Many programmes getting underway this year will have construction horizons of 10 years or more – not to mention an operational lifetime many decades longer, as well as increased complexity and a broader set of target outcomes.
The prospect of major change during an asset life cycle, especially of 50 years or more, that straddles multiple political and economic cycles is an inevitability, not an incidental risk. Programmes therefore need to be set up with adaptability to succeed.
To do so, businesses and asset owners must:
1.
Choose the right delivery model and expertise
The set-up process should take a 360-degree view, identifying not just the ownership of each element of the programme but also what the organisation’s overarching priorities are and who has the technical expertise and experience needed to successfully oversee the delivery of the programme.
Before choosing the right delivery model, businesses should take the time to identify such points before the design phase begins, appointing the right team to support them, better equipped to define what project success looks like, and how to achieve it even as their priorities and needs evolve.
While the choice of delivery model will inevitably turn on key metrics such as time and cost, the focus should be on value – and how both client and supply chain will achieve agreed strategic, environmental, commercial and social value outcomes.
Intelligent delivery models should be more than a list of instructions or targets. They must articulate and embed the behaviours needed to maximise digitally-enabled collaboration and agility through every stage of the project.
2.
Integrate delivery and commercial models
The commercial model should also be more than just the web of individual contracts which underpin the project. It should provide a mechanism to drive intended behaviours and reward value - working towards achieving the agreed strategic outcomes.
Central to this is the appropriate apportioning of risk and reward between the organisation, their partners and the wider supply chain to maximise value and support sustainable, longer-term relationships.
Rather than loading all the input cost risk onto suppliers, the best commercial models will be carefully calibrated to manage risk and reward outcome outperformance, rather than inputs, and balance market maturity with economics.
That way both suppliers and client will have ‘skin in the game’ and will mutually benefit from improved performance and programme outcomes.
Programmes procured this way tend to attract more, and better quality, bidders at the tender stage. Once delivery begins, the shared sense of purpose and clarity on roles and responsibilities makes the programme team more agile and incentivises collective, rather than individual, performance.
3.
Dive into digital
Digital tools don’t just make people and processes more productive – they are also creating new, more efficient ways of working.
While its ultimate goal may be to deliver optimum outcomes for cost and schedule, digital’s role should be central right from programme inception. From design to cost planning, to mapping a project’s carbon footprint throughout its construction lifecycle using tools such as our Embodied Carbon Calculator, digital is critical to successful set-up.
The goal should be to establish a multi-dimensional digital environment. Designers, engineers and suppliers need to collaborate in real-time and must have access to ultra-detailed, live and interrogable data.
To deliver its full potential, a digital strategy needs to be embedded in project delivery and backed by a clear understanding not just of what, where and when data is collected – but also how its use will unlock new construction techniques, attract and engage suppliers and deliver greater certainty for the client.

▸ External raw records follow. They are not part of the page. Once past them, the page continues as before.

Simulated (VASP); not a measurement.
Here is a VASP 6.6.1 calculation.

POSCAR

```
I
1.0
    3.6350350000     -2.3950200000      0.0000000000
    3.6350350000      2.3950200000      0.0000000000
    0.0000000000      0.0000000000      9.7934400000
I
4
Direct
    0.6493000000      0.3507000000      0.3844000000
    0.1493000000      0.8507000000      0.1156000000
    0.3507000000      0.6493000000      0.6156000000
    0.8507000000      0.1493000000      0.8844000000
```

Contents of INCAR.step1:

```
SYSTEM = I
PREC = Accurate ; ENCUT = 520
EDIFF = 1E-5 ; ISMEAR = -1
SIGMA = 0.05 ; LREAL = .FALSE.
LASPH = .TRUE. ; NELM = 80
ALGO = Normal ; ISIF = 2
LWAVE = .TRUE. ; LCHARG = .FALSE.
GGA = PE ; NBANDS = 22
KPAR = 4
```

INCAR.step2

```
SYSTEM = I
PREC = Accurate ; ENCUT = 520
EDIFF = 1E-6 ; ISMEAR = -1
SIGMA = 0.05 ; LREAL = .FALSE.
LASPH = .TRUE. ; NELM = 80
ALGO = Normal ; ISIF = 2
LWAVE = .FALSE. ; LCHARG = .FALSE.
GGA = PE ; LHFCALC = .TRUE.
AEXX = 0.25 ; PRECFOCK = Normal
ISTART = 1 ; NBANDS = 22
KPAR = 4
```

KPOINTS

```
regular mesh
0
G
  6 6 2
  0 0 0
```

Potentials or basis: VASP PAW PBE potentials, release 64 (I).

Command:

Sophisticated digital technology also provides an indirect, but no less important, benefit by helping to attract talent to the programme and to the wider construction industry.
For a sector with a chronic skills shortage, which has struggled to attract graduates favouring other industries, the best digital tools can showcase construction’s dynamism and its ability to deliver lasting improvements to the way people live, work and travel.
4.
Get future-ready to manage disruption
Predictive modelling is the next frontier in digital. Used correctly, it enables the client to understand where the project is now, where it is heading and how their asset might be affected by change throughout its lifecycle.
From GPS tracking of materials as they progress through the critical path, to understanding the impact of long-term trends like climate change or unexpected events, leaps in data processing power allow digital teams to anticipate and manage disruption during both the construction and operational phases.
Future planning needs to be underpinned by a well-structured understanding of the past, and this is where access to precisely benchmarked data, whether from earlier stages of the same programme or similar projects in the sector, is invaluable.
We have gathered real-world performance data from our teams around the globe through the use of our proprietary digital platform known as ‘the Hive’; which contains the apps we use to deliver agility, accuracy and ongoing validation on behalf of our clients.
Sustainable outcomes, from long-term to lifetime
With an asset that might take 10 years to build, and then remain in operation for decades, fundamental and repeated change is inevitable.
Those responsible for commissioning, construction and operation, therefore need to incorporate the right expertise and technology into the delivery model, right from the start.
The best managed programmes will be robust and responsive in the face of change - enabling leaders to shift the focus from dealing with individual contingencies to ensuring continuity.